It is also important that any new office development promotes street life. In recent years in the UK landlords are finding it difficult to let offices on small business parks where there are no facilities and the bigger ones are trying to add residential so they can support more shops and services. It has been noted that many current park occupiers are looking at town centre locations because of the better public transport and the retail and leisure that is there.
The implication being the competitive advantage a city centre offers is it's environment, with other offices, retail and restaurants a short walk from your desk. New office buildings should be hard against the sidewalk with ground floor retail/lesiure units. It really does not matter about anything else as long your streets are filled with active uses and the sidewalks have people on them all day long.

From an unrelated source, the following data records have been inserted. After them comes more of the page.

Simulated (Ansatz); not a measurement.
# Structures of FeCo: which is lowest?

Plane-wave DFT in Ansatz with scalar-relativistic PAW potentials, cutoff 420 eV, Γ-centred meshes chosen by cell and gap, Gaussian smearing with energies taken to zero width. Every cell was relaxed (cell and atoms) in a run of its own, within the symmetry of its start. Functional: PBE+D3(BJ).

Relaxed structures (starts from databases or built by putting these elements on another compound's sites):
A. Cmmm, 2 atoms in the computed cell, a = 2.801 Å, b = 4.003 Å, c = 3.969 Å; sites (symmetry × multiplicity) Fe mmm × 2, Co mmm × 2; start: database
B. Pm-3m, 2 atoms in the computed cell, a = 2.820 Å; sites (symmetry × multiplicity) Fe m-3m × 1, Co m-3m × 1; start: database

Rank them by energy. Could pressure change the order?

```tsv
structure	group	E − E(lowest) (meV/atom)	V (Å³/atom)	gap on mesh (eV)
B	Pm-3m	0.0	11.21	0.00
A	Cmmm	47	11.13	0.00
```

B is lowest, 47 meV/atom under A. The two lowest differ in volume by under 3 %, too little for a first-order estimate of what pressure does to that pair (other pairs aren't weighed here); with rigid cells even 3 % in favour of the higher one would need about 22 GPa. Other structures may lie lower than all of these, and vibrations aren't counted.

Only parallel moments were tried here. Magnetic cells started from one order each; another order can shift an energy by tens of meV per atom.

I driven a few US cities downtowns that looked like they had been evacuated, they'd turned themselves into a business park that was a bit denser than the suburban ones.
The key to city centre vitality is a dense residential hinterland. If there were a 100,000 people with a mile of the metro line between downtown and Indian rd, for example then there would be sufficient population to support a diverse retail and leisure scene. This in turn would attract more office occupiers and a virtuous circle.
Getting from here to there is the difficult part.
But if Phoenix resumes it's growth it should not be too hard to get a 200,000 people out 5 million to live in a dense inner core.
The city should concentrate on making the core as attractive as possible to business and residents and have the correct zoning policies so the right form of development occurs.
I've drawn a few quick maps to give you an idea about what is needed. The actual boundaries of these lines don't matter it is just to illustrate broad principles.
Light blue - zone for increased density, multifamily and row homes.
Pale red - employment led mixed use at increased density. New development built to streetwall, active ground floor uses.
Red sites - examples of underused sites that could make good employment buildings.
Orange- sites that are underused, could make good residential apartment blocks.
Purple - University/Bio science.
As the population rises, it would be good to have a few good shopping streets, here I've drawn possible streets that should have stricter rules on including ground floor uses for retail and leisure. Again, the actual streets chosen do not matter, but it is important that retail is not scattered around the area, broken up by car park ramps and blank office lobbies. Not all streets can support ground floor uses so it would be best if certain streets were declared a priority.